I knew enough about the show’s premise that I was ready to dive in. I had watched The Carrie Diaries, the prequel to the series, and loved every minute of it. Yes, I enjoyed a teen soap with a young writer protagonist and fun 80’s fashion! I also hate to admit it but I love watching films and TV shows set in New York. Now that I live here I can spot the fantasy of onscreen New York City. I’m like that’s total bullshit, you can’t make it from that part of Brooklyn to midtown in a half hour like that! I do enjoy how filmmakers romanticize the city and try to capture how magical it is — because it is enchanting, even if you have to be a little delusional to see it.  

From April to July, I watched every SATC episode, both movies, and the reboot. The show is riddled with egregious moments, especially when it comes to trans women and Black men, but I couldn’t stop watching. I had embarked on this journey and needed to see it through to the end. 

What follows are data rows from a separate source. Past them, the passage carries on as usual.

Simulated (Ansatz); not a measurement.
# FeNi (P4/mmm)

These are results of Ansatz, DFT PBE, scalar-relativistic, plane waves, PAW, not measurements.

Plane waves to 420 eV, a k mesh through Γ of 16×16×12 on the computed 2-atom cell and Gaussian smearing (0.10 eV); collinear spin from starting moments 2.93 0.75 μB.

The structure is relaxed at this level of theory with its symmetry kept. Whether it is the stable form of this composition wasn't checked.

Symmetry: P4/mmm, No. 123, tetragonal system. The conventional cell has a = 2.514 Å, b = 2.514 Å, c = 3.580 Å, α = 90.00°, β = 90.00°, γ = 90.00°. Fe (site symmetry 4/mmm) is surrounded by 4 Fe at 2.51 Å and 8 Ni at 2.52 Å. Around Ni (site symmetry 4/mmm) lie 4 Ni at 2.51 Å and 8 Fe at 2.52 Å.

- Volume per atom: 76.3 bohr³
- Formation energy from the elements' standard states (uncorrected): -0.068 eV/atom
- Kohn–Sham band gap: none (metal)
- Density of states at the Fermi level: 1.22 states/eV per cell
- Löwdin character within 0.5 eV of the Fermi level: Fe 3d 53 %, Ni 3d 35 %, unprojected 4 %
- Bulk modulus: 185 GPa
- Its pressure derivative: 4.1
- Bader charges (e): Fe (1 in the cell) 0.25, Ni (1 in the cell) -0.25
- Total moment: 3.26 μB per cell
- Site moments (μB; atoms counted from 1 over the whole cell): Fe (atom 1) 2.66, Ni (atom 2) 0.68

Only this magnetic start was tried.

So there I was, a 30-something queer, Mexican woman writer living in Brooklyn in 2024 watching a show about a 30-something straight, white woman writer living in Manhattan in 1998 and I couldn’t help but wonder…how could I level up my friendships to match the devotion of Carrie’s crew? It’s a question I thought about as the show progressed.

Carrie, Samantha, Miranda, Charlotte are more than just girlfriends, as the straights would say. They’re chosen family. Even if the lives of these fictional women are wildly different from mine, I recognize the importance of their connections to each other. I see it over and over again in queer communities and here it was modeled by Manhattan’s elite.